Differentially Private Model Personalization

Abhradeep Guha Thakurta
Adam Smith
(2021)
Google Scholar

Abstract

We study personalization of supervised learning with user-level differential privacy. Consider a setting with many users, each of whom has a training data set drawn from their own distribution $P_i$. Assuming some shared structure among the problems $P_i$, can users collectively learn the shared structure---and solve their tasks better than they could individually---while preserving the privacy of their data? We formulate this question using joint, \textit{user-level} differential privacy---that is, we control what is leaked about each user's entire data set.

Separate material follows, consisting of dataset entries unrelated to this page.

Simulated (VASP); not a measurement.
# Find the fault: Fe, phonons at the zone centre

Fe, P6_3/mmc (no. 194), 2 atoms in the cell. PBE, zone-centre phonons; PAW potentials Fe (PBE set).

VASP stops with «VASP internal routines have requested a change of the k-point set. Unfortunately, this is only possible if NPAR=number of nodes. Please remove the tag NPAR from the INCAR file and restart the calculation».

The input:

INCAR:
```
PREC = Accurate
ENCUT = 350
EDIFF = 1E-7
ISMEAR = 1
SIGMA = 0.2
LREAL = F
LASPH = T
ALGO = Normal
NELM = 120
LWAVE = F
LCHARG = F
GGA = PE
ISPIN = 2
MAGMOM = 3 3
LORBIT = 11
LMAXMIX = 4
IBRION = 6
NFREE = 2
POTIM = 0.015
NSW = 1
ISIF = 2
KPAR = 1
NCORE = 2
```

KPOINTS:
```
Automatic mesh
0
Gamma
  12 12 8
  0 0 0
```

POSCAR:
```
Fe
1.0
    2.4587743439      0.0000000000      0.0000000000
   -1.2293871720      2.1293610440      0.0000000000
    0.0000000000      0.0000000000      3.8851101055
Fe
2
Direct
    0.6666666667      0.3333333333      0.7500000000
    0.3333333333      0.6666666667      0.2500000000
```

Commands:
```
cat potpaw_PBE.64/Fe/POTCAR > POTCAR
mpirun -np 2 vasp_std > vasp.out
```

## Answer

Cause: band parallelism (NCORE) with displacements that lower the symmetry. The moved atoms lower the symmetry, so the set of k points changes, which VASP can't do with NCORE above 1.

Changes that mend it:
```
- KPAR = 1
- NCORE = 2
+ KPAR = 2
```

We provide algorithms that exploit popular non-private approaches in this domain like the Almost-No-Inner-Loop (ANIL) method, and give strong user-level privacy guarantees for our general approach. When the problems $P_i$ are linear regression problems with each user's regression vector lying in a common, unknown low-dimensional subspace, we show that our efficient algorithms satisfy nearly optimal estimation error guarantees. We also establish a general, information-theoretic upper bound via an exponential mechanism-based algorithm.

Finally, we demonstrate empirically (through experiments on synthetic data sets) that our framework not only performs well in the studied linear regression setting, but also extends to other settings like logistic regression that are not captured by our estimation error analysis.